/BigDataProject

Data Cleaning, Data Analysis and Data Exploration

Primary LanguageJupyter Notebook

BigDataProject

Data Cleaning, Data Analysis and Data Exploration

Final Project Report - https://docs.google.com/document/d/10eXqXr4Je853OHkP8QWWdvTtgI-MkoKViFRyaKvKYQk/edit#

Google Doc Data Cleaning - https://docs.google.com/document/d/1SmbZb3nXtPsxA4_KVE0zSXGsQbahm659BlG7nZxJiVY/

Crime Dataset Link - https://data.cityofnewyork.us/Public-Safety/NYPD-Complaint-Data-Historic/qgea-i56i

Part 1 - Data Cleaning

Steps to Reproduce Results

  1. Download dataset from Crime Dataset Link provided above. Rename file as 'NYPD_Complaint_Data_Historic.csv'.

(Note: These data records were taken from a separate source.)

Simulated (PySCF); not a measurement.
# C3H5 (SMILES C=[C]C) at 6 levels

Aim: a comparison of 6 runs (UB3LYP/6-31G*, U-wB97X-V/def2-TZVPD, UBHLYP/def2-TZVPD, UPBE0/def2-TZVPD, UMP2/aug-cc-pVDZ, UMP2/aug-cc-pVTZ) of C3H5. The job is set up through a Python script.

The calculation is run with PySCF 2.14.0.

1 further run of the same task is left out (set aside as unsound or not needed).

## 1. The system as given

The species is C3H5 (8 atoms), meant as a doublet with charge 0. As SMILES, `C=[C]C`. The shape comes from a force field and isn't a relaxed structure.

  2. Login to hadoop cluster. Create directory project.

  3. Copy csv file from local to the hadoop cluster in project directory -

    Command: scp -r NYPD_Complaint_Data_Historic.csv NetID@dumbo.es.its.nyu.edu:/home/NetID/project/ .

    Also copy the scripts you want to run to the hadoop cluster.

  4. Put the csv file into the Hadoop File system -

    Command: hfs -put NYPD_Complaint_Data_Historic.csv

  5. Running script for individual columns (Eg. for column 10)-

    Command: spark-submit --py-files=helper.py col10.py NYPD_Complaint_Data_Historic.csv

  6. To obtain cleaned csv file with all columns

    Run script ./execute.sh

    Then Run Command: spark-submit --py-files=helper.py merge.py NYPD_Complaint_Data_Historic.csv

  7. Cleaned csv can be obtained using below command

    Command:hfs -getmerge data.csv cleaned.csv

Part 2 - Data Analysis

The complete data analysis was performed on the cleaned csv file obtained after data cleaning.

Steps to generate cleaned csv file are mentioned in Part 1 above.

Pre Requisites - Python, Pandas, Jupyter Notebook, Matplotlib, Numpy

Steps to Reproduce Results

  1. Upload the cleaned csv file obtained from Part 1 to the Hadoop cluster-

    Command: hfs -put cleaned.csv

  2. Run scripts to generate data which will be used to plot results- Scripts can be downloaded from the Data Analysis/scripts folder.

Command: spark-submit --py-files=helper.py crimes_by_year_month.py cleaned.csv

  1. Copy data generated after running the scripts from the hadoop cluster to local machine in the Data Analysis/data folder-

Command: scp -r NETID@dumbo.es.its.nyu.edu:/home/NETID/project/DataAnalysis/* .

  1. Start jupyter Notebook from the DataAnalysis folder- Command: jupyter notebook

  2. Open any of the ipynb files (eg - crimes_by_year.ipynb) to run and generate plots.

Part 3 - Data Exploration

  1. Weather - Crime rate is high during summer as compared to winter.

    Monthly Weather Data in New York collected from link - http://www.holiday-weather.com/new_york_city/averages

    Utilized crimes data over the month generated during analysis to prove hypotheses.

  2. Poverty - Crime rate increases with increase in poverty

    Yearly Poverty Data in New York Boroughs collected from link - http://www1.nyc.gov/site/opportunity/poverty-in-nyc/data-tool.page

    Utilized crimes data over the years in New York Boroughs generated during analysis to prove hypotheses.